REVIEW: The Care and Taming of the Rogue by Suzanne Enoch
Dear Ms. Enoch:
After finishing the previous trilogy which I believe to contain some of the best work of your career, I was delighted when The Care and Taming of the Rogue arrived on my doorstep, ridiculous title notwithstanding. With the adventurer hero, I thought we might be getting something unique again.
While prose in The Care is a well written, the book lacked the emotional appeal of the previous three. In fact, in writing this review, I found my memory to be totally devoid of this book even though I read it only a week ago. Even the notes that I took failed to jog any emotional response.
Bennett Wolfe is a former adventurer in the Congo. He was thought dead and his journals were stolen by one of his fellow travelers. While he was presumed dead, said fellow traveler, Captain David Langley, published a memoir using Wolfe’s journals and notes and took the opportunity to paint Wolfe in a very unflattering light. Bennett’s uncle, the Marquess of Fennington, has Bennett declared dead so as to take part in the profits of the memoir. Bennett is not dead and shows up in England five months later, pissed off and ready to drive Captain Langley into his own grave.
Bennett is further enraged to discover that the African Association who funded his trip to the Congo is considering Langley’s application; that Bennett is viewed as an unsavory incompetent; and that Langley is being feted for deeds that Bennett himself undertook.
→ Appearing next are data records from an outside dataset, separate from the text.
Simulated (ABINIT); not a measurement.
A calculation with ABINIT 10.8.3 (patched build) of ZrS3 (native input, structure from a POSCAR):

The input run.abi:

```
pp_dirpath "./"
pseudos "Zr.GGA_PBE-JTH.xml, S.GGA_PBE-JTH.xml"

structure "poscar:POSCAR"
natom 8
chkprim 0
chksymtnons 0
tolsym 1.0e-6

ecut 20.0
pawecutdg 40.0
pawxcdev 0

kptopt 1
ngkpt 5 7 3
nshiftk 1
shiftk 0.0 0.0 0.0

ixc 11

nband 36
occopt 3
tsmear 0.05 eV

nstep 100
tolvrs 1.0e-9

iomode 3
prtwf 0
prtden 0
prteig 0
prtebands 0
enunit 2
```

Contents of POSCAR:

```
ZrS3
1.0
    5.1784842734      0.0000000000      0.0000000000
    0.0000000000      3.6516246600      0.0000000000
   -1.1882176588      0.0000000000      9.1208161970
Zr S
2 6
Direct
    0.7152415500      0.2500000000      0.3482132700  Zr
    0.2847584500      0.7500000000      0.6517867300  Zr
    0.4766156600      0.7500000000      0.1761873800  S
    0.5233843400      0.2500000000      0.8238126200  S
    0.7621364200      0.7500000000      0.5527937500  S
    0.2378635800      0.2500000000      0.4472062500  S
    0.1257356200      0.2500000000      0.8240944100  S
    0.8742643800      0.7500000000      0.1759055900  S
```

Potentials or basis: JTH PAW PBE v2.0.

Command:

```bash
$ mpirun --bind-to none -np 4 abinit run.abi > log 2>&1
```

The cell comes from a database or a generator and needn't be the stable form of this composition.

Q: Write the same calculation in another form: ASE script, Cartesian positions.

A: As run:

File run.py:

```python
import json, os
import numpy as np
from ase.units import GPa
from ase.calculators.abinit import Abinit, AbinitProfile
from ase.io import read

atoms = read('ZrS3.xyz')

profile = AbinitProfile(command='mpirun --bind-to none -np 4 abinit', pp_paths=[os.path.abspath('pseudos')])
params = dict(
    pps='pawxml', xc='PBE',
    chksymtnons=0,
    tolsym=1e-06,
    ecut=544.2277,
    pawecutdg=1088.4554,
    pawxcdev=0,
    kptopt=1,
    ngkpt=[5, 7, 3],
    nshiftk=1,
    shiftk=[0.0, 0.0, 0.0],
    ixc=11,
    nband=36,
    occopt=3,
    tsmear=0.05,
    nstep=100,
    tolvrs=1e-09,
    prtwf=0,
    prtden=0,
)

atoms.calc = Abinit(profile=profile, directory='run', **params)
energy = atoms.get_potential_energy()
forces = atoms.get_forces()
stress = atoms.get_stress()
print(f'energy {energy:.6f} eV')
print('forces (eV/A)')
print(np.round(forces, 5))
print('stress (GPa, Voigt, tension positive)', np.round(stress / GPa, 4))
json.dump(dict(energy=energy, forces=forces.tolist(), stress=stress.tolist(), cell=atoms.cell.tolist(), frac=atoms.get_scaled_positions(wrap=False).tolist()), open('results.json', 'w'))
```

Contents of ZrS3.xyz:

Lady Phillippa is the standard historical romance heroine. She’s the younger, less attractive sister of a society darling. She is interested in books and not interested in the fripperies of the leisured class. She has read all of Bennett Wolfe’s books and knows instantly that Bennett Wolfe did not pen that last memoir. Bennett has a champion in Phillippa and he needs it for in order to get revenge against Captain Langley, Bennett must appear to be sauve, sophisticated, and polished. Essentially he needs to act like Captain Langley.
For all Phillippa (and others) urging, Bennett doesn’t listen. At one point he engages in a fisticuffs with Langley during a party. This further ostracizes him from society and imperils his standing with the African Association.
Bennett is faced with a two pronged dilemma. First, he wants to get back to adventuring and falling in love with Phillippa means settling down in England. Second, he wants to get back at Langley but is at a loss on how to do so (well, not a loss, he just doesn’t want to exert the effort, the self control it would take). Bennett is like a puppy – fun, loveable, but untamed and wont to do naughty things even though he knows full well it will result in some negative consequence. In some aspects, Bennett is a too stupid to live hero, always acting against his own self interests.
Phillippa, for the most part, is Bennett’s foil. He enjoys spending time with her because she’s read his books and appears genuinely interested in his adventuring while all the other young ladies only want him because of his good looks and celebrity status. Which is to say, Phillippa didn’t seem any more different than the other young ladies. Further, Phillippa supposedly loves adventuring, but everyone, including Phillippa tells Bennett she is not leaving England. Why? It’s not like she likes anyone in society and she clearly loves Bennett’s trips. There was little to hold Phillippa’s interest but, of course, if she wanted to travel that would ruin all the supposed tension between the two and thus leave the book nearly conflict free.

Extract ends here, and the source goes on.